The 2022 cost-of-living adjustments (COLAs) that affect pension plan dollar limitations and other retirement-related provisions have been released by the IRS. In general, many of the pension plan limitations will change for 2022 because the increase in the cost-of-living index due to inflation met the statutory thresholds that trigger their adjustment. However, other limitations will remain unchanged.
The 2022 cost-of-living adjustments (COLAs) were released for:
- pension plan dollar limitations, and
- other retirement-related provisions.
Highlights of Changes for 2022
The contribution limit has increased from $19,500 to $20,500 for employees who take part in:
- most 457 plans, and
- the federal government’s Thrift Savings Plan.
The catch-up contribution limit for employees aged 50 and over in the plans above remains $6,500.
The annual limit on contributions to an IRA remains unchanged at $6,000. The $1,000 IRA catch-up contribution amount is not subject to inflation adjustments.
The income ranges increased for determining eligibility to make deductible contributions to:
- Roth IRAs, and
- to claim the Saver’s Credit.
Taxpayers can deduct contributions to a traditional IRA if they meet certain conditions. The deduction phases out if the taxpayer or their spouse takes part in a retirement plan at work. The phase out depends on the taxpayer’s filing status and income.
- Single taxpayers covered by a workplace retirement plan, the phase-out range is $68,000 and $78,000, increased from between $66,000 and $76,000.
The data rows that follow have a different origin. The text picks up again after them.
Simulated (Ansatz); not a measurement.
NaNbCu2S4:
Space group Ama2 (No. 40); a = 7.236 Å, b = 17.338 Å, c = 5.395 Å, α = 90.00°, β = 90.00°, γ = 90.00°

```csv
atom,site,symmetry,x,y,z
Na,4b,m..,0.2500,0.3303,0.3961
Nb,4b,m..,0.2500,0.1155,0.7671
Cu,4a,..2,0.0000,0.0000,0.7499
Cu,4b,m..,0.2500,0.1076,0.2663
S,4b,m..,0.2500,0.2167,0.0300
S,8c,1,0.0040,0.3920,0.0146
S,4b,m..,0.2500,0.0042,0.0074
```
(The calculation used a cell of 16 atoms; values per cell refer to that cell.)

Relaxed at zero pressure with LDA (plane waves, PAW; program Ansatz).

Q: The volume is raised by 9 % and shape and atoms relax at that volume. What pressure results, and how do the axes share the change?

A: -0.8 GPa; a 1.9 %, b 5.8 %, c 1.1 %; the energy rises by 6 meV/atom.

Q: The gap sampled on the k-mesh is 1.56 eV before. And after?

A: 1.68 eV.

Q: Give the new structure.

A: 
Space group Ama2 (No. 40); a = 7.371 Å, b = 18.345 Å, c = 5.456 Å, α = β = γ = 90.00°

- Joint filers, when the spouse making the contribution takes part in a workplace retirement plan, the phase-out range is $109,000 and $129,000, increased from between $105,000 and $125,000.
- An IRA contributor, who is not covered by a workplace retirement plan but their spouse is, the phase out is between $204,000 and $214,000, increased from between $198,000 and $208,000.
- For a married individual filing a separate return who is covered by a workplace plan, the phase-out range remains $0 to $10,000.
- The phase-out ranges for Roth IRA contributions are:
- $129,000 to $144,000, for singles and heads of household,
- $204,000 to $214,000, for joint filers, and
- $0 to $10,000 for married separate filers.
Finally, the income limit for the Saver’ Credit is:
- $68,000 for joint filers,
- $51,000 for heads of household, and
- $34,000 for singles and married filing separately.